DETROIT – The Morouns are at it again.
For years, they did everything they could, largely by spreading campaign contributions around, to prevent a new bridge from being built across the Detroit River, something nearly everyone else agreed was essential for the economies of Canada and the United States, especially Michigan and Ohio.
They finally failed, and the internationally owned Gordie Howe International Bridge is now rising over the Detroit River about a mile south of the Morouns’ almost century-old Ambassador Bridge.
Now, the Morouns want to buy a piece of Detroit’s Riverside Park, so they can build a new bridge next to their old one, and those who live nearby aren’t happy.

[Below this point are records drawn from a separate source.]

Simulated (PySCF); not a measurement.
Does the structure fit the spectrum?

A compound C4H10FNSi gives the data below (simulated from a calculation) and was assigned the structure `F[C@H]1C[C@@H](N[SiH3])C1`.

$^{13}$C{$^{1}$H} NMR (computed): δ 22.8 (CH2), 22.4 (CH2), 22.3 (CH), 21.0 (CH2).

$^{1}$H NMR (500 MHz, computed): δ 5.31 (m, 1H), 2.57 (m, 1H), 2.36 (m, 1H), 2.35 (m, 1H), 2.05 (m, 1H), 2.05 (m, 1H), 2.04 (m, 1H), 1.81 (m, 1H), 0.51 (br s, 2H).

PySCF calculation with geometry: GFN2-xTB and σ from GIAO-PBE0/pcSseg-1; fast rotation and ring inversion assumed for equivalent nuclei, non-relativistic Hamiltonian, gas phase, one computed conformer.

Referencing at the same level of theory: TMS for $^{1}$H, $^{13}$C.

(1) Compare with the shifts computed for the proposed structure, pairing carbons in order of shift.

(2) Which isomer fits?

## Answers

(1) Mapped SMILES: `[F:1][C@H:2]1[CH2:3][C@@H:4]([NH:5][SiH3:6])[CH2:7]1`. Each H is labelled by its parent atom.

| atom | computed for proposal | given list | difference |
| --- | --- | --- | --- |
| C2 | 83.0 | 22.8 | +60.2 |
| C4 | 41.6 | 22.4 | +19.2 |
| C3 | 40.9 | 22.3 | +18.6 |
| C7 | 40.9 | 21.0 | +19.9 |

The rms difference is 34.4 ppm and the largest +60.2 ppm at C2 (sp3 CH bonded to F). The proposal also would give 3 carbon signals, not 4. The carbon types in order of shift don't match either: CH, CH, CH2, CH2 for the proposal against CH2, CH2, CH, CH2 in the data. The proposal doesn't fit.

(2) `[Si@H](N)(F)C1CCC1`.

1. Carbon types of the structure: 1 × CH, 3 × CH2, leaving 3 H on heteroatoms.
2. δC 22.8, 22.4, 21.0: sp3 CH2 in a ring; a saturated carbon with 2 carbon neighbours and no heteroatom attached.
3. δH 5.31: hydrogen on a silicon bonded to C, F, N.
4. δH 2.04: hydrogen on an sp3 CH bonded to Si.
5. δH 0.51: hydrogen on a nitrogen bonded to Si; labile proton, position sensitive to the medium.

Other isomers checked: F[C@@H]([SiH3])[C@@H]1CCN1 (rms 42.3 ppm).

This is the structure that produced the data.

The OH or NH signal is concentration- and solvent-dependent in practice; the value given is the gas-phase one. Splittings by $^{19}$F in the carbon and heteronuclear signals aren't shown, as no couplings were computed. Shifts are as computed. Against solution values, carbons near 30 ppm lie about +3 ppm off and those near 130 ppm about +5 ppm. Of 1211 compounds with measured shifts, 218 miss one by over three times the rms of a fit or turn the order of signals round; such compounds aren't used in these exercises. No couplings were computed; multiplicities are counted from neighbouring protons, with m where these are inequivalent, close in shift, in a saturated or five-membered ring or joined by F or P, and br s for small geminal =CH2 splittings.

“We don’t trust them to keep their word,” said Deb Sumner, a former teacher and longtime community activist who has lived in the Hubbard Woods area near the Ambassador Bridge for decades.
“They want to give the city $2 million to fix up the rest of Riverside, but that’s not enough to make it a world-class park, and there has been no discussion at all of community benefits,” she said.
That was echoed by Gregg Ward, the owner of the nearby Detroit-Windsor Truck Ferry, which transports vehicles carrying hazardous materials across the river to and from Canada.
“If they do build a new bridge, it will increase air pollution, with a lot of particulate matter in the air, not to mention noise pollution and the exhaust of all those trucks idling,” he said.
“This is a golden opportunity to have some leverage over the Morouns,” he added. Ward, who for years has been on a crusade to get the city and the media to recognize what the family has been doing, noted that the city has issued at least 400 unpaid blight tickets to eyesore and/or dangerous Moroun properties.
Six years ago, as part of another deal to acquire some city-owned land, the Morouns agreed to pay off $156,887 in blight and code violations tickets they had accumulated.
But observers say their various businesses, primarily the Detroit International Bridge Co, have racked up many more since, and have done little or nothing to bring their properties up to code. Sumner, who doesn’t much trust Detroit Mayor Mike Duggan either, bristles with indignation because the Morouns don’t seem to be held to the same standards as everyone else.
“With the Gordie Howe bridge (which will be jointly owned by Michigan and Canada) they had to sign a legally binding community benefits agreement before (Detroit) transferred any city-owned land that was needed for the bridge,” she said.
That benefits package came to $48 million. So why, she wants to know, doesn’t the city require the same of the Morouns?
“This is the best opportunity we’ve ever had to make them accountable. We’re crazy if we don’t seize it,” she said.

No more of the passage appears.